From: Michael Lucas <michael.lucas@linuxworld.com>
Subject: Customizing the FreeBSD Kernel (eng)
Customizing the FreeBSD Kernel
FreeBSD for the Linux administrator
Summary
As Linux and FreeBSD often run side by side, Linux administrators
would do well to learn how to configure FreeBSD to meet their
needs. Michael Lucas presents a guide to customizing the FreeBSD
kernel, written for the Linux oriented. (3,400 words)
By Michael Lucas
C ustomizing a Unix kernel is a rite of passage for the system
administrator. Linux and many System V Unixes have a friendly,
menu-driven kernel configuration system. A system administrator needs
to have a good grounding in a variety of Unixes, however. You would
configure FreeBSD's kernel in a manner completely different than the
one in which you would System V or Linux.
Linux and FreeBSD are frequently found side by side. They're both free
Unix-like systems. Each has particular strengths; FreeBSD is known for
its network services, and Linux has strong desktop facilities. A
multiple-boot system can have both FreeBSD and Linux partitions. With
FreeBSD's Linux compatibility and the right kernel options, you can
even use both simultaneously.
This step-by-step guide includes a discussion of some of the core
differences between the FreeBSD kernel and the Linux kernel;
descriptions of the kernel configuration, build processes, and common
kernel options; ways you can gather more information; and steps to
take if you have trouble.
The FreeBSD kernel building system is very powerful, and it only
requires a bit of familiarity to use it quickly and efficiently.

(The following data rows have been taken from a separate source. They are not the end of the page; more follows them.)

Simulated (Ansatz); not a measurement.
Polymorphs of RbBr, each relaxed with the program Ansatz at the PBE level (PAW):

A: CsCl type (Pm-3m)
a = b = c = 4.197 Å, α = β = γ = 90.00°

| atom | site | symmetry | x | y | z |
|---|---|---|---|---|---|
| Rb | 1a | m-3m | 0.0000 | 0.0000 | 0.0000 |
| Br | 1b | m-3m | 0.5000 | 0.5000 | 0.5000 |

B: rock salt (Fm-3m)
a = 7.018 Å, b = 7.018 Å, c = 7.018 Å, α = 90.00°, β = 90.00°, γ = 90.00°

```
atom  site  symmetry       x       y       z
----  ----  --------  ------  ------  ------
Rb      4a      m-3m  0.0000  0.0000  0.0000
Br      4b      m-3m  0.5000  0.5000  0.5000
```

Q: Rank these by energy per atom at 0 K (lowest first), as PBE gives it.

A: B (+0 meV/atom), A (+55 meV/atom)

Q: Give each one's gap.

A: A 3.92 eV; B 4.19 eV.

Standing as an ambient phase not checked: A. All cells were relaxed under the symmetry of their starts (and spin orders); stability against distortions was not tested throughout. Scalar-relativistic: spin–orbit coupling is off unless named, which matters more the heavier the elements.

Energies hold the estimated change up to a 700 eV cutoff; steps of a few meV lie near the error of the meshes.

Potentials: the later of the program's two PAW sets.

We'll only discuss the i386 kernel here. The Alpha kernel is handled
in a very similar manner, but most of us aren't lucky enough to have
an Alpha lying around to test new operating systems. Alphas also have
slightly different kernel requirements, and not all functions are
fully implemented. Check LINT (more on this later) for details.
You can also apply most of the information discussed here to NetBSD
and OpenBSD, with some minor changes.
Your hardware
Before building your kernel, you need to know what hardware you have.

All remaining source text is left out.